Election year brings a billion hacking attempts per day to Utah’s online systems
Jul 10, 2018, 7:10 PM | Updated: Jul 11, 2018, 12:44 pm
SALT LAKE CITY, Utah – Leading up to Utah’s June primary election, state employees have been busy blocking more than a billion hacking attempts every day, according to the state elections office.
“The closer we get to Election Day the more attacks we get,” said elections director Justin Lee. “As we got close to the election, we went over a billion attacks a day.”
The attempted intrusions targeted the state’s overall information network, but it’s believed the would-be hackers were targeting Utah’s elections systems, Lee said, because the attacks amplified as the June 26 primary neared.
“We’re talking 12,000 attacks-plus a second that the IT guys are doing their job and they’re blocking,” Lee said.
Earlier this year, the Utah State Elections Office worried it might be the target of increased cyberattacks due to former presidential candidate Mitt Romney entering the U.S. Senate race. In fact, Utah officials reached out to the Department of Homeland Security to develop a security plan because of Romney’s high-profile status and hawkish foreign policy position towards Russia.
“We’ve seen stuff coming from Russia, from China, from the actors where you’d expect it to come from,” Lee said about the geographic origins of the suspicious online traffic. “We’re seeing attacks from all over the world.”
In 2017, the Utah Department of Technology Services defended the state’s data systems from 500,000 to 700,000 attacks per day, according to Phil Bates, the department’s chief information security officer. In June of this year, that number peaked at more than a billion attempts per day—or about 80 percent of the total traffic attempting to access the Utah’s online systems.
A cybersecurity expert with accounting and business advising company Eide Bailly said he wasn’t surprised by the level of suspicious traffic.
“They’re looking for some sort of a vulnerability, a hole in fence or something like that,” said Richard Hickman, with the firm’s computer forensics department. “They’re doing a lot of automated scans to be able to see if there’s anything that’s left open.”

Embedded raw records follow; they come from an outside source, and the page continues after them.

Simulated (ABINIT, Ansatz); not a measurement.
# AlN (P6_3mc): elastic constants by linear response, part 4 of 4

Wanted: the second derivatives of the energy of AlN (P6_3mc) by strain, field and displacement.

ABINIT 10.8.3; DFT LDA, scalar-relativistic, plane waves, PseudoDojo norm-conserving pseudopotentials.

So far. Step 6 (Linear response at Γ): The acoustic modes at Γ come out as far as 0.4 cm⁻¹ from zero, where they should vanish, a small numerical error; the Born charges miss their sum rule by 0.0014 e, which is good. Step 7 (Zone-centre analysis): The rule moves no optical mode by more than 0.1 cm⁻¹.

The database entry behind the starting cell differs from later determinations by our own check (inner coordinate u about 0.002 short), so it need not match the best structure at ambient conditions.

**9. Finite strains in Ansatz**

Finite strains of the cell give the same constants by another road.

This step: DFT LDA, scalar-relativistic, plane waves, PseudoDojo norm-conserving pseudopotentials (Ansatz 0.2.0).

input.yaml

While Utah’s electronic voting machines have not never been connected to the internet, the state’s voter registration database could be hacked from the outside. The database contained names, addresses, political party affiliations, voter participation history, dates of birth, and possibly driver’s license numbers or partial Social Security numbers.
“If you got in there, you could change people’s voter information around, which would affect how they could vote,” Lee said.
Besides the threat of accessing personal information, Lee said the hacking attempts could also be designed to create doubt about the integrity of the elections system.
“Whether they actually effect anything or change anything is one thing but then there’s sort of just eroding the trust in the democratic process,” he said. “That’s what we’re concerned about, we want to make sure the vote is secure but we also want to make sure the public’s trust is secure in what we do.”
Leading up to the general election in November, Lee said they expect another upswing in hacking attempts.